But the differences became pronounced last July when a Mungiki regional commander allegedly stabbed Maina in the abdomen after a disagreement in his vast Kitengela estate. Although he vehemently denies the incident, witnesses claimed the incident occurred when Njenga called a meeting of other Mungiki members to discuss how to share the group’s wealth. “Mungiki members feel that during their heydays, before Maina converted to Christianity, they made a lot of money and they were well taken care of.
Ever since Maina got saved, times have been hard on members and it was decided that it was better to share the wealth Maina acquired through Mungiki.
That way, Maina will remain with his church while Mungiki can continue with their activities,” said our source.
At the height of its influence, members claim the group boasted as many as 500,000 members and collected Sh2 million daily in extortion fees.

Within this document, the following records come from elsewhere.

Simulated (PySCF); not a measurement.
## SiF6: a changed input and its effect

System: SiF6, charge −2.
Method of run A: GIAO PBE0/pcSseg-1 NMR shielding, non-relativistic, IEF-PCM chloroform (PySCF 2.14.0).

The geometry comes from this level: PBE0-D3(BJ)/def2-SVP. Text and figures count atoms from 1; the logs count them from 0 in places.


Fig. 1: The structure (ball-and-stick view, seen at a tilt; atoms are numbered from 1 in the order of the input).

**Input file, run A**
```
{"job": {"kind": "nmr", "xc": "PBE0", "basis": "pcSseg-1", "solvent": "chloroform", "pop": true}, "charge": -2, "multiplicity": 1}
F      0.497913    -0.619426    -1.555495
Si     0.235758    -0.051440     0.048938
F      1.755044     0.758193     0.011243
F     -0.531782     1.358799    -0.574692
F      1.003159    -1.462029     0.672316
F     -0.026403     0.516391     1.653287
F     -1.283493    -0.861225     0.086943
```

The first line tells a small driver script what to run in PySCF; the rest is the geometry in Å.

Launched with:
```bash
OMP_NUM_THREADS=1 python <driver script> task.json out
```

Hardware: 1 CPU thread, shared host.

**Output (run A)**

From these proceeds, Mungiki is thought to have bought about a piece of land in Kitengela,estimated by some members to be 1,000 acres and other undocumented properties around their strongholds. Members from the splinter group say that majority of these properties are registered in the name of Njenga, and now they want them shared out equally.
Njenga owns a house in Kitengela, and another one in upscale Karen, which borders an estate where some of Kenya’s top politicians live. S
Efforts to reach Njenga throughout the week bore no fruit as his aides who had promised us an interview said he was too busy to honour it.